Mathematics of Graphs Flashcards

Flashcards based on lecture notes about graph theory, including constructing graphs, terminology, Eulerian and Hamiltonian circuits, weighted graphs, planar graphs, and graph coloring.

Graph

A set of points called vertices and line segments or curves called edges that connects vertices.

Multiple Edges

Two or more edges that connect the same vertices.

Loop

An edge that begins and ends at the same vertex.

Connected Graph

A graph where any vertex can be reached from any other vertex by tracing along edges.

Complete Graph

A connected graph in which every possible edge is drawn between vertices.

Path

An alternating sequence of vertices and edges representing a trip from one vertex to another.

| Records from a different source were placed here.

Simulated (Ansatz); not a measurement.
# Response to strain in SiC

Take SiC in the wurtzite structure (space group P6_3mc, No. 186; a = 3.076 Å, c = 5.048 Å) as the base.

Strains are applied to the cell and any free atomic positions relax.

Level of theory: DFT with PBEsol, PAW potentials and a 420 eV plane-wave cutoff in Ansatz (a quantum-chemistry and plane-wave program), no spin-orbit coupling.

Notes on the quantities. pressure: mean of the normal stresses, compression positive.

Closed Path (Circuit or Cycle)

A path that begins and ends with the same vertex.

Adjacent Vertices

Two vertices are adjacent if there is an edge joining them.

Complete Graph (Kn)

A graph where every pair of vertices is adjacent, denoted by Kn, where n is the number of vertices.

Degree of a Vertex

The number of edges attached to a vertex.

Simple Graph

A graph with no loops and at most one edge between any two vertices.

Equivalent Graphs

Two or more graphs are equivalent if the edges form the same connections of vertices in each graph.

Eulerian Graph Theorem

A connected graph is Eulerian if and only if each vertex of the graph is of even degree.

Euler Circuit

A circuit that uses every edge of a graph, but never uses the same edge twice.

Euler Path

A path that uses every edge of a graph exactly once, starting and ending at different vertices.

Euler Circuit

A closed path that uses every edge of a graph exactly once, starting and ending at the same vertex.

Euler Path Theorem

A connected graph contains an Euler path if and only if the graph has two vertices of odd degree with all other vertices of even degree. The Euler path must start at one of the vertices of odd degree and end at the other.

Hamiltonian Path

A path that visits every vertex exactly once, but does not have to end at the same vertex it started.

Hamiltonian Circuit

A path that uses each vertex of a graph exactly once and starts and ends at the same vertex.

Dirac's Theorem

If every vertex in a connected graph with at least three vertices and no multiple edges has a degree of at least n/2 (where n is the number of vertices), then the graph is Hamiltonian.

Weighted Graph

A graph in which each edge is associated with a value, called a weight.

Traveling Salesman Problem (TSP)

Given a list of cities and the distances between each pair, find the shortest possible route that visits each city exactly once and returns to the origin city.

Greedy Algorithm

A method for finding a Hamiltonian circuit in a complete weighted graph by choosing the edge with the smallest weight at each step.

Edge-Picking Algorithm

A method for finding a Hamiltonian circuit in a complete weighted graph by marking edges of smallest weight without completing a circuit or adding a third edge to a single vertex until a Hamiltonian circuit is formed.

Planar Graph

A graph that can be drawn so that no edges intersect each other (except at vertices).

Plane Graph

A planar graph that has been drawn in the plane without any edge crossing, dividing the plane into regions.

Euler's Formula

In a connected planar graph, v + f - e = 2, where v is the number of vertices, e is the number of edges, and f is the number of faces/regions.

Graph Coloring

Assigning a color to each vertex of a graph such that no two adjacent vertices have the same color.

Chromatic Number

The minimum number of colors needed to color a graph so that no edge connects vertices of the same color.

Four-Color Theorem

Every planar graph/map is 4-colourable.